Culture/period: Early Islamic
Date: 7thC-8thC
Production place: Made in: Tabaristan, North Iran, Mazandaran (province)
Excavated/Findspot: Tabaristan, North Iran, Mazandaran (province)
Materials: silver, gold
Technique: gilded
Dimensions:
Diameter: 19.7 centimetres
Height: 4 centimetres
Inscriptions:
Inscription Script: Pahlavi
Inscription Language: Persian
Inscription Translation: Anushzad
Curator's comments:
Bivar reads the inscription as Khorezmian and giving the weight of the bowl. Blurton, 1997:
During the first century of Islam, vessels reflected earlier cultural traditions of the area in which they were made.
Tabaristan was famous for silver vessels decorated in relief with scenes derived from the iconography of the Sasanian Empire.
Hundreds of vessels were sent to the Caliphal court at Damascus and then to Baghdad where their beauty was celebrated in contemporary poetry.
British museum 1963,1210.3
A Post-Sasanian plate in the British Museum, which Ghirshman dates in the seventh century A.D. shortly after the fall of the dynasty,
represents a figure in a banquet scene clad in a girdle with short straps studded with metal circles.

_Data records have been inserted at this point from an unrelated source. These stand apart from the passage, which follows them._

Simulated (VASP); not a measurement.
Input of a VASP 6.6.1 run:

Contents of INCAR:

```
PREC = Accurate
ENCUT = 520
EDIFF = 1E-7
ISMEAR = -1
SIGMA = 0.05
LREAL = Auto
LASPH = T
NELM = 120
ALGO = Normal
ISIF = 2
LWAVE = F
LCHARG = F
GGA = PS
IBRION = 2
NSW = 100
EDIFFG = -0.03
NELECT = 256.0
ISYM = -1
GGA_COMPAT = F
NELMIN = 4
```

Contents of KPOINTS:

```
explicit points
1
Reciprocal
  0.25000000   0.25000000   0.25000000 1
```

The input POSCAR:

The stylization of the drapery and the heavy square faces of the figures are closer to Central Asian than Persian prototypes.
Perhaps the plate was made on the eastern borders of Iran which would account for the presence here of a Central Asian type of belt.
Elsie Holmes Peck, The Representation of Costumes in the Reliefs of Taq-i-Bustan. Artibus Asiae, Vol. 31, No. 2/3, 1969, Fig. 16.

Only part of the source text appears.